Unlike virtually every cannabis event or counter culture trade show that I’ve ever been to, Hall of Flowers drastically limits the amount of signage and booth building that each brand is allowed to do, and this is a good thing in my opinion.
Each booth space is divided by these really cool slatted bamboo side and back walls that not only provide a clean, uniform look for the showroom, but they greatly reduce the amount of crap that each vendor needs to haul with them to Santa Rosa to delineate their space on the floor.
The modular style of the walls allows for easy display of shelving for products or imagery to hype the brand and the uniform spaces mean that each company gets an equal look from passers-by and will be judged on the quality of their product and their branding, rather than the quantity of it.

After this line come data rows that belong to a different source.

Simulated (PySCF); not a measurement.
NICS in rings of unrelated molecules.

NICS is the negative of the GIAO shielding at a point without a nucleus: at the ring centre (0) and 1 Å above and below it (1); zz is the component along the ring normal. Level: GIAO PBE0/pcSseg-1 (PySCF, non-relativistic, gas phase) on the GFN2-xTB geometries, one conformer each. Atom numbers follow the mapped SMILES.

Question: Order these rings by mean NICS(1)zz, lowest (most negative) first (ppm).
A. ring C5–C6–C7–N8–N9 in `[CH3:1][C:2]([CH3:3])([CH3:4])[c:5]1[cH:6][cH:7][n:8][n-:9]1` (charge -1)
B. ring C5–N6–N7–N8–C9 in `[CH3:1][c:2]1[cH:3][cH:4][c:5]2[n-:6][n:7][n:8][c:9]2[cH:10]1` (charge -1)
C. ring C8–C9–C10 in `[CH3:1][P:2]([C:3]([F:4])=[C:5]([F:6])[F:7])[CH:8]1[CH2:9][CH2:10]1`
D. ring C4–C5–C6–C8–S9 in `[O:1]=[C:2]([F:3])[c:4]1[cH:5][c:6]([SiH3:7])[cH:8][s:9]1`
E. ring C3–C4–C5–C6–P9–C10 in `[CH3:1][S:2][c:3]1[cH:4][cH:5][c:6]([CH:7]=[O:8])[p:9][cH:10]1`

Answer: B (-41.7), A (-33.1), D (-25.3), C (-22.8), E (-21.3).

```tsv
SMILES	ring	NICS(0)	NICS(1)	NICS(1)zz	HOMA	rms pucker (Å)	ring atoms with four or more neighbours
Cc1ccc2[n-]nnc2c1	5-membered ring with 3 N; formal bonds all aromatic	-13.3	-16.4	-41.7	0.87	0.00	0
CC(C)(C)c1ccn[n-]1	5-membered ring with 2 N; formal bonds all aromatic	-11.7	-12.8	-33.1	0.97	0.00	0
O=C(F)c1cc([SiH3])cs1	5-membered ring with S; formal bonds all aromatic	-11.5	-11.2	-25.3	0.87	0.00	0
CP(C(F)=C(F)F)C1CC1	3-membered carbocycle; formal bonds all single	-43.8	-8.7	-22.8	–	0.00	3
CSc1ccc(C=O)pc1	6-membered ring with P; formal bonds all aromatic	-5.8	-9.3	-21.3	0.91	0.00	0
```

Bill, Jeff, and I loved it because the walls are like six feet high and the three of us are nearly six and a half feet tall so it made it easy for us to find each other if we got split up.
It was also very easy to find exactly what booth or brand you were looking for thanks to maps being handed out at the entrance and useful signage everywhere you looked to help guide you to the good stuff.
Living up to its name, the vast majority of the vendors at the show were there to push cannabis and cannabis-infused goods. There has been some critique online already about the quality of the buds on display but we found it to be a pretty damn accurate depiction of the legal market as it stands today – some absolute fire in a sea of midgrade, mass produced boof.
The fact of the matter is that if they limited the show to only companies providing 5-star weed on the legal market, they could hold it in a walk-in closet.
Instead, what we saw were a lot of well-funded startups trying their hardest to keep their heads above water while also trying to appear equal parts authentic and confident. Many of them will figure it out, some will not. . . that’s business.
LOUDER FOR THE PEOPLE IN THE BACK
Hall of Flowers has witnessed what works at cannabis related events, and what does not. They have picked pieces and parts from shows inside and outside of the cannabis space to create one dope-ass Frankenstein of funk.
One of the main “outside” influences on the direction of the event is the tactfully outspoken mega-entrepreneur Gary Vaynerchuk, whose proven radar for “the next big thing” led him to the epicenter of the cannabis culture.
Now a partner with L.A.-based Green Street – the industry’s most forward-thinking branding and marketing agency – Gary V is laying his profanity-laden wisdom on our community and, love him or otherwise, the smart people in the room are paying attention.
At the inaugural Hall of Flowers show in 2018, Vaynerchuk served as the keynote speaker and by all accounts completely wowed the crowd with his cutthroat insights and his genuine excitement about this new industry blooming before his eyes.
This year he also took the stage, moderating a discussion that essentially boiled down to the power of branding. The Bros. and I had to collectively pick our jaws up from the floor once the hour had ended as Gary, point by point, completely validated all of the effort that our crew has been putting in for years now to build our brand through compelling content creation.
Put this quote in your pipe and puff on it a bit:
“If your shit sucks and your brand is phenomenal, it’s just going to speed up the process of people figuring out that your shit sucks.”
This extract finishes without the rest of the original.